Foster City is poised to close the fiscal year with nearly a $5 million cushion, but residents hoping that means a spending spree might want to tap the brakes. City finance staff say the brighter outlook is mostly the product of timing quirks, one-time boosts, and vacant jobs, while long-term obligations like capital projects and pension costs are still waiting in the wings.
At today’s council meeting, Finance Director Nate Cruz told the council, "We are projecting that we will end the year in the black with a positive fund balance, or net revenue, of $4.9 [million], or almost $5 million," according to the San Mateo Daily Journal. The paper reports that transient-occupancy tax receipts are running about 7 percent below last year’s pace, and Cruz said the city has brought on audit capacity to begin TOT audits aimed at pinpointing the shortfall. Councilmembers also weighed staffing savings, roughly $3 million this year from unfilled positions, as a major piece of the improved picture.
VLF Backfill and Reserves
The city’s quarterly financial update shows that part of the turnaround came when Foster City received previously uncertain property-tax-in-lieu-of-vehicle-license-fees payments, often called VLF backfill, that lifted near-term revenue, according to the City of Foster City. That report lists General Fund Unrestricted Reserves at about $63.1 million at the end of FY 2023–24 and notes a VLF backfill of roughly $667,000. Staff flagged that the results are helped by one-time and timing items and cautioned that multi-year structural pressures from labor and benefits are still a concern.

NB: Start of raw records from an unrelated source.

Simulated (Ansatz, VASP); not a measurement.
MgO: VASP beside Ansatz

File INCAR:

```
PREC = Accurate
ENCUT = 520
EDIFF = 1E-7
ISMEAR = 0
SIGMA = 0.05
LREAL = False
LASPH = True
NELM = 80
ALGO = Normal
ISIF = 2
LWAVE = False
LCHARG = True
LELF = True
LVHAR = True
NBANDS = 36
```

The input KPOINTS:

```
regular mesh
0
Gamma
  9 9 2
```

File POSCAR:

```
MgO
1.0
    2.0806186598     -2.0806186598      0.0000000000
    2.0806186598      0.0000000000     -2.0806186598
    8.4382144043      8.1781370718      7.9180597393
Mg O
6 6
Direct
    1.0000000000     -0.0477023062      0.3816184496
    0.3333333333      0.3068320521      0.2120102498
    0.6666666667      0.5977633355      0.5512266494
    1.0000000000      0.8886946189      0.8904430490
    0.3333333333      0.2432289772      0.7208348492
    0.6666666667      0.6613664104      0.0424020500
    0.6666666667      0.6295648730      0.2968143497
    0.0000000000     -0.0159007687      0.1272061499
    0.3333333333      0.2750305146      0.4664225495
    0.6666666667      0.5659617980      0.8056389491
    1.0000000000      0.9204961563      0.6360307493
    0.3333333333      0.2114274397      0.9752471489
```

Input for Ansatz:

Council Moves on Pension Prepayment
The council voted to move forward with a $15 million lump-sum payment to CalPERS designed to target investment losses the system faced in 2022. Cruz said that a one-time payment would save the city about $2 million a year for roughly 16 years. Councilmembers agreed to scale back the payment from a larger proposal so funds would remain available for other needs, including police-station upgrades, according to the San Mateo Daily Journal. Even with the pension move in play, officials noted that planned transfers of about $5 million a year to capital improvements effectively wash out the projected surplus.
What To Watch Next
The next signals to watch are the results of the TOT audits and the timing for the CalPERS prepayment and capital projects spending. Those outcomes matter because the current forecast leans on one-time receipts and staffing savings rather than sustained revenue growth, and the city will have to juggle infrastructure work alongside other priorities. Hoodline previously covered Foster City’s slow pace on state housing targets in a report on the city’s slow pace on state housing targets, a dynamic that could complicate trade-offs as council members finalize spending plans.
For now, city leaders say they plan to watch the audit findings and the capital program rollout before making new spending commitments. Residents can track the details in upcoming council agendas and staff reports posted on the city’s website.